There’s a new sheriff in town, and the ecommerce landscape no longer looks like the Wild West.

In this article, we’ll share the international ecommerce laws you must abide by if you want to stay on the right side of the law in nine global markets, including:

  1. The United States
  2. Canada
  3. The United Kingdom
  4. The European Union
  5. China
  6. India
  7. Australia
  8. New Zealand
  9. Mexico

A word of caution: This guide has been compiled to offer a general overview of international ecommerce laws for online sellers. It is not intended to provide or be relied on for legal advice. We always recommend speaking with a qualified legal advisor for specific advice about your individual legal requirements.    

Regional regulations with a global impact

Writing an article about international ecommerce laws without first referencing a regulation that impacts sellers everywhere would be impossible. The EU’s General Data Protection Regulation (GDPR) changed how the world dealt with consumer data before spawning a series of copycat regulations. These include the California Consumer Privacy Act (CCPA) and the subsequent California Privacy Rights Act (CPRA). Similar laws exist in territories all over the world. The good news is that these regulations largely mirror the EU’s GDPR. 

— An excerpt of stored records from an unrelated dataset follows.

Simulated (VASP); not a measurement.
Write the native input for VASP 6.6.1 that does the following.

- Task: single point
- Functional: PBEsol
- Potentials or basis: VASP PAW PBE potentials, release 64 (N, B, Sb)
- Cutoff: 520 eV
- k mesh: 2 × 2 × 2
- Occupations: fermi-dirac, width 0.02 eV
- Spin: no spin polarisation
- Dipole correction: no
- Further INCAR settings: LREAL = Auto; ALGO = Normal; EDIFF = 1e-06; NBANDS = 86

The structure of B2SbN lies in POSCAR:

Technology companies invest a lot of time and effort to ensure they comply with regulations like GDPR. Therefore, you should be in a good place if you work with trusted technology providers and are not doing anything silly like moving data around on spreadsheets, email, and memory sticks.

Now we’ve got the law that everyone has heard of out of the way, let’s dive into some of the other international laws that impact online sellers.

Ecommerce laws and regulations in the United States 

For no reason other than our previous reference to the Wild West, let’s start with the United States. So, how does an online seller targeting US consumers stay on the right side of the law? 

Consumer protection in the United States 

Online sellers should be aware of both federal and state consumer protection laws. These include the Federal Trade Commission (FTC) Act, which demands sellers provide accurate product descriptions, disclose relevant terms and conditions, and honor warranties and return policies.

Sales taxes in the United States

Online sellers may be required to collect and remit sales taxes on their online transactions. This will depend on various factors, such as the seller’s nexus (physical presence) in a state and their sales volume.

Data privacy in the United States

When collecting, storing, and using customer data, online sellers should be aware of federal and state laws relating to digital privacy. The aforementioned CCPA, CPRA, and GDPR laws are prime examples of regulations you must comply with. Even if your business is not based in these areas, you will still need to comply with these regulations if you collect data from residents or citizens of these regions.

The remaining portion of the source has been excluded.